Market Overview: Nifty 50 Futures
Nifty 50 Head and Shoulders on the monthly chart. The Nifty 50 made a strong bull bar and closed close to its high this month. It is currently trading close to the wedge-top pattern’s top. Bulls may expect this trend to continue until the measured move is reached, as the Nifty 50 has already shown a bull breakout of the head and shoulders. On the weekly chart, the Nifty 50 has also created a robust bull bar that closed close to the high, and the market is presently trading close to the top of the expanding triangle pattern. Be aware that large, strong bull bars near the end of a bull trend may indicate a sell climax rather than a continuation of the trend.
Nifty 50 futures
The Monthly Nifty 50 chart
- General Discussion
- Since the bears were unable to reverse and produce a bear breakout of the wedge top, bulls who were already holding long positions shouldn’t sell.

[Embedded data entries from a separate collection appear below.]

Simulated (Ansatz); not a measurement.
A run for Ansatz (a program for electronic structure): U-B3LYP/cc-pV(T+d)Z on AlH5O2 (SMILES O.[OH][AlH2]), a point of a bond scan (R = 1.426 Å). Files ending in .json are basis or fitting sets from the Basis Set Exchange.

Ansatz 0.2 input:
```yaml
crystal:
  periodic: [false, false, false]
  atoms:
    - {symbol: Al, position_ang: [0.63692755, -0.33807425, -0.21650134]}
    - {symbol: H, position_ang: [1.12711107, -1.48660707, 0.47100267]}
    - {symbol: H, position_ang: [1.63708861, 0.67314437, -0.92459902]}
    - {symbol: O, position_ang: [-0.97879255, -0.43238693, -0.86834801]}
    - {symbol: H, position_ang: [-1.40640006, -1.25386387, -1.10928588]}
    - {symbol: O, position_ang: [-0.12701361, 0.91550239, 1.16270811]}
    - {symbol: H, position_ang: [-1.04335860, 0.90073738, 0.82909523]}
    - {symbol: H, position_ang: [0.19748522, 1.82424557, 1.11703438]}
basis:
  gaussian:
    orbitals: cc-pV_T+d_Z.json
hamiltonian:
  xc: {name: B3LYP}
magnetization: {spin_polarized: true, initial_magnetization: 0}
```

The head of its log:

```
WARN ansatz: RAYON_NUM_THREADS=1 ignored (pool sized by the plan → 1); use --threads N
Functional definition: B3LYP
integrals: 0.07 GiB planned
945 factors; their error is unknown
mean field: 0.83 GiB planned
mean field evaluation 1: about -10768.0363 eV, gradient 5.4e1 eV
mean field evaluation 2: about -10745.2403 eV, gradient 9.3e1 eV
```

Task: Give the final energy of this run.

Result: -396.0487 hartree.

- Until the market exhibits a strong bear breakout of the wedge top, bears shouldn’t be selling.
- Traders without any open positions may proceed long with a modest stop-loss and a target.
- Deeper into the price action
- Over the previous ten bars, bulls were able to create strong, consecutive bull bars, while bears were unable to create strong, consecutive bear bars.
- This suggests that there is a significantly lower likelihood of a strong and successful bear breakout than there is of a strong bull breakout of the wedge top.
- Patterns
- A trader can exit out of a head and shoulders pattern at either of the following two levels. First, get out of the market when the move reaches the measured move equal to the shoulder height. If the market continue to exhibit strength, traders will wait until the market reaches the measured move that corresponds to the head’s height.
- The likelihood of a tight trading range near the top of the wedge-top pattern would rise if bulls are unable to produce a strong follow-through bar.
- A wedge top has a 25% chance of a successful bull breakout, meaning that 75% of wedge top bear breakouts are successful.
The Weekly Nifty 50 chart
- General Discussion
- Bulls with long positions may hold them until the market makes strong consecutive bear bars or reaches the breakout gap measured move.
- Bears shouldn’t sell until the market forms a strong bear bar, even though the strong bull bar may be a sell climax.
- Deeper into price action
- The market is heading sharply upward in the expanding triangle, indicating a possible sell climax.
- There is a good probability of a narrow trading range preceding a breakout whenever the market moves sharply in the direction of an important level (such as the top or bottom of a trading range, a channel, an expanding triangle, or measured moves).
- Take note that bears may begin selling in anticipation of a reversal and bulls must liquidate their positions if a strong bear bar follows a strong bull bar.
- Patterns
- The market is getting closer to both the expanding triangle’s high and the breakout gap measured move target.
- Based on the height of the strong bull bar, bears can anticipate a measured move lower if a strong bear bar follows the bull bar.